Subject: [EL] Speech v. press (was: Floyd Abrams & Citizens United)
From: Jon Roland
Date: 10/4/2010, 9:24 AM
To: "election-law@mailman.lls.edu" <election-law@mailman.lls.edu>
Reply-to:
"jon.roland@constitution.org"

The best interpretation of the original meaning of "speech" and "press" is that "speech" is the creation of an informative message and "press" the dissemination of such a message, by whatever means anyone or anything may choose. The First Amendment therefore says that Congress shall not in any way restrict the production or propagation of communications. It is reinforced by the absence of any delegation of powers to do most of the things that raise the issue. By the common law rules of construction, powers are to be strictly construed, and if there is any doubt whether an official has a power, the presumption must be that he does not.

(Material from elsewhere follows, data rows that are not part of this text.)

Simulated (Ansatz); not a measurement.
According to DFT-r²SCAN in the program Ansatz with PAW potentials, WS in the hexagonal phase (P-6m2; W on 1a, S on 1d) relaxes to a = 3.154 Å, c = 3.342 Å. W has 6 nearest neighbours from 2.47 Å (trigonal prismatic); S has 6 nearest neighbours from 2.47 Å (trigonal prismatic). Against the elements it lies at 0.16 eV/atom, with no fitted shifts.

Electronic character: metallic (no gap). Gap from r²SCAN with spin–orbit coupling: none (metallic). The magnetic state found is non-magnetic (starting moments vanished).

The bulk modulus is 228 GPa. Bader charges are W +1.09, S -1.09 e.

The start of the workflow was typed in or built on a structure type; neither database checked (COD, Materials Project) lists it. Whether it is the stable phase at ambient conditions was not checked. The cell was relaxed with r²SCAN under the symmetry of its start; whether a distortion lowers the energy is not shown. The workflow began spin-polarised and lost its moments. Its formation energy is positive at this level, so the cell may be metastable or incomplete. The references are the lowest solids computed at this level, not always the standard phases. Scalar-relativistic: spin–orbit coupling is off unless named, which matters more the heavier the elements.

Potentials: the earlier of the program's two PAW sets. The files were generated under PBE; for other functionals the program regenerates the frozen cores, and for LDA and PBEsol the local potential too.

Citizens United was correctly decided not just because the First Amendment forbade such a statute, but because there is no authority to adopt such a statute even if there were no First Amendment. It makes no difference what kind of thing is doing the communicating. The same principle applies to anything, whether it be a human individual, a corporation, an animal, a space alien, or the fungal and algal components of a lichen communicating chemically to symbiose. "No law" means no law. Period. The prohibition is absolute and has no exceptions. If you think that impractically severe, amend the Constitution.